Despite those elements, the mountain man’s lifestyle — hard hunting, hard drinking, independent and reckless — met a criteria that appealed to many and hasn’t been seen again to this day. This didn’t fall on deaf ears in Hollywood, which turned out scores of movies on the era, none more popular than Jeremiah Johnson, in which Robert Redford portrays the lifestyle from a bumbling beginner and Indian-fighter, to a savvy trapper.

I thought the movie sensational, but watched it every time I saw it listed in TV Guide, and had become a mountain man crazed kid who stayed awake at night visualizing a free life in the mountains, carving out a little piece of the American Dream. I read a book called Give Your Heart to The Hawks, and anything else I could find on the subject. By the time American history rolled around in high school I was an expert on the subject. I remember a three-day run in class where my hand went up before anyone else’s, that enthusiasm returned by blank stares from classmates looking to the back row where, usually, there was a kid with his face buried in hunting and fishing periodicals rather than digging into the assigned reading or paying attention to the teacher. For those three days I was the stellar student. Unfortunately, the mountain man era lasted just 50 or 60 years and we were onto the stock market collapse and the Great Depression and the space race before we knew it. My C average was safe.

My interest in the period didn’t die with American history. I continued to read every title I could find. But I was unfulfilled; most of these works were fiction, the sights and sounds of the mountain man era being delivered by those who had no personal experience making a life in the rugged mountains. Even A.B. Guthrie’s The Big Sky, which portrays a mountain man’s existence and eventual regret for the taming of wild lands, and is considered Montana’s greatest piece of literature, couldn’t be called entirely accurate.

The problem, of course, was that few of the real mountain men were capable of putting pen to paper and fewer still took the time. An exception was Andrew Garcia, who worked his way north from the Southwest to Montana, where he toiled as a trader during 1878 and 1879. I came across his landmark work, titled Tough Trip Through Paradise, while taking a Montana writers’ course at the University of Montana.

I was fascinated by the writing, which depicted the author’s interactions with mountain men and Indians, and included passages that detailed scenes from the Musselshell country surrounding modern day Harlowton, where I have hunted antelope, off and on, for the past 20 years. Some of the landscape descriptions in Tough Trip are so detailed that I can hunt antelope, look across the prairie and say, “That must be the place Garcia wrote about.”
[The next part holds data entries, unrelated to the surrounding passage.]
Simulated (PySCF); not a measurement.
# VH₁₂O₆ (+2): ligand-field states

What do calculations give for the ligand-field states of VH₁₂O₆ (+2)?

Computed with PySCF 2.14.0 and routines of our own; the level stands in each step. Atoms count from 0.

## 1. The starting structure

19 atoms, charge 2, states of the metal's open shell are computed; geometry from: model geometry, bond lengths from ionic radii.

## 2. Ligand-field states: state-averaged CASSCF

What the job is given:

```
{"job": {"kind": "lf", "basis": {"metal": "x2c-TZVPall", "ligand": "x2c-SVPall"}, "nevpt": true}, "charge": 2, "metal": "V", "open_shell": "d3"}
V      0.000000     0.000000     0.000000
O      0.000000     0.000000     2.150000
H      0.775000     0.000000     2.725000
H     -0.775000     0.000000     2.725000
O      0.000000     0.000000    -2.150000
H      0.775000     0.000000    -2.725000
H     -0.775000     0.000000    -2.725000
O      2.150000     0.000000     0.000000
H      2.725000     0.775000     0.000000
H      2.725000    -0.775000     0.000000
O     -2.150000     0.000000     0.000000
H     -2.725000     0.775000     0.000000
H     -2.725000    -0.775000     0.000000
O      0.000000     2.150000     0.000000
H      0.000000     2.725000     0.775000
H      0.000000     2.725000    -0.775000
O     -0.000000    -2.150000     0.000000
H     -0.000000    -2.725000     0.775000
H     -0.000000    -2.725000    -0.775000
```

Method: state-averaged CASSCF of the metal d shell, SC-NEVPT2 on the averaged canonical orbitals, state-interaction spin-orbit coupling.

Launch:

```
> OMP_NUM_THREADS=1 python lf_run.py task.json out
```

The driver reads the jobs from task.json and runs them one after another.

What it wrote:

Tough Trip is a no-holds-barred look at what it was like to live at the end of the mountain man era, an especially revealing description of the state of the Indian tribes at that time as Garcia ended up marrying three Indian women, including In-who-lise, who plays a major role in the book. He describes those romances along with tales of grizzly bears, drunkards, thieves, and the challenges of trading with the Indians and the mountain men at that time.

Equally fascinating is the history of Garcia’s manuscript, reportedly a 2,000-plus-page description that he penned in his later years after a chance meeting with a historian who told him his experiences and words were unique and valuable.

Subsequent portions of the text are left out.